SUMMARY OF INVENTION

Technical Problem

In order to further improve the performance of the fin in view of the technique of PTL 1, the present invention aims to provide a heat exchanger with improved heat radiation performance, a power conversion device including the heat exchanger, and a method for manufacturing an inner fin for the heat exchanger.

Solution to Problem

In a heat exchanger including an inner fin having heat transference and disposed in a flat passage, and a power conversion device including the heat exchanger, the inner fin is formed by a plurality of fin portions having a convex shape formed by a top surface portion and a side surface portion and having a hollow inside the convex shape; when a direction in which the plurality of fin portions are formed and lined to be continuous via a coupling portion is defined as a first direction and a direction in which slits are formed between the plurality of fin portions and lined is defined as a second direction, the plurality of fin portions are arranged at a predetermined interval in the second direction; and the inner fin is arranged such that the first direction and the second direction respectively forms an acute angle with respect to a flow of a refrigerant flowing in the flat passage.
A method for manufacturing an inner fin for a heat exchanger disposed in a flat passage of the heat exchanger and having heat transference includes a first step of performing rectangular punching at a predetermined interval along a side of a plate material having heat conductivity; a second step of performing bending with respect to a longitudinal direction of the plate material to form a plurality of fin portions; a third step of cutting the plate material in an oblique direction with respect to the side so as to be accommodated in the flat passage; and a fourth step of removing a plurality of incomplete fin portions produced by the cutting in the third step.
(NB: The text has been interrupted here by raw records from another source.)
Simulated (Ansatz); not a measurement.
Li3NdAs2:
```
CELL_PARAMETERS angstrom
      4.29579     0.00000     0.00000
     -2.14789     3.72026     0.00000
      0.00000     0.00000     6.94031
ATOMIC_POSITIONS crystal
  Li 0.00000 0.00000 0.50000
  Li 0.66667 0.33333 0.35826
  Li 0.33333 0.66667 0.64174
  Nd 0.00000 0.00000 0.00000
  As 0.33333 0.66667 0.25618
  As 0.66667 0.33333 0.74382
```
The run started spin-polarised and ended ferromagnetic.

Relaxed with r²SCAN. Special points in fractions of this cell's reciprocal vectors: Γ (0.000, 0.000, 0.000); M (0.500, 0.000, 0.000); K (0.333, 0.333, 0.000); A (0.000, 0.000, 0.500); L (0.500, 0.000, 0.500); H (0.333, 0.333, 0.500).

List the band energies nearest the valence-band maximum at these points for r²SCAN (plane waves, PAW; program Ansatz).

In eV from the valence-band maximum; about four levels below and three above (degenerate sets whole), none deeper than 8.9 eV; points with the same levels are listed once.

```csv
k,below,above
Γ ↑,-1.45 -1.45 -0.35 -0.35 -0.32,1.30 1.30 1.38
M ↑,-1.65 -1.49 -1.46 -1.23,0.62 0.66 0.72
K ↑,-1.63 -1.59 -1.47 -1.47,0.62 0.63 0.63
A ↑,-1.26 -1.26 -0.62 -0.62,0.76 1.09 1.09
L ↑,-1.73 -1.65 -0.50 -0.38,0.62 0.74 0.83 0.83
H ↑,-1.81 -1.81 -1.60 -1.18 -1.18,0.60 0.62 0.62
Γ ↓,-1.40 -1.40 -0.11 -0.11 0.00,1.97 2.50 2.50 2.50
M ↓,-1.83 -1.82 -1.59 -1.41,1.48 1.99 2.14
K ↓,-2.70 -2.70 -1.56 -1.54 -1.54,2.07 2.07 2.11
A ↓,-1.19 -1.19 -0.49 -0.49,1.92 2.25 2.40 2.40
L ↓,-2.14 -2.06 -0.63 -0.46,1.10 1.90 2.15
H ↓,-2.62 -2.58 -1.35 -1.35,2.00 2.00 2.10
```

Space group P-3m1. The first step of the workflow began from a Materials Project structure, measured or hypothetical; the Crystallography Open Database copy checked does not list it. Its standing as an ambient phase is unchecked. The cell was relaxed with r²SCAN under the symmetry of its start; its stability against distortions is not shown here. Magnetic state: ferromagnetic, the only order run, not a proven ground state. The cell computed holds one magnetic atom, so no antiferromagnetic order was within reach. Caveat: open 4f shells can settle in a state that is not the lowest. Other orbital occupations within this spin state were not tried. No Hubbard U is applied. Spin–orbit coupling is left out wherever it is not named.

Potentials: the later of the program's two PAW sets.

Advantageous Effects of Invention

A heat exchanger with improved heat radiation performance, a power conversion device including the heat exchanger, and a method for manufacturing an inner fin for a heat exchanger can be provided.

BRIEF DESCRIPTION OF DRAWINGS

FIG. 1 is a block diagram of an entire power conversion device.

FIG. 2 is a circuit diagram of a molded body of the power conversion device.

FIG. 3 is an external view of the molded body of FIG. 1 .

FIG. 4 is a cross-sectional view taken along line A-A of the molded body of FIG. 2 .

FIG. 5 is an exploded view of a power module including the heat exchanger of the present invention.

FIG. 6 is an exploded view of a first water channel of FIG. 4 .

FIG. 7 is an exploded view of a second water channel of FIG. 4 .

FIG. 8 is a structural diagram of a cooling water channel according to the first embodiment of the present invention.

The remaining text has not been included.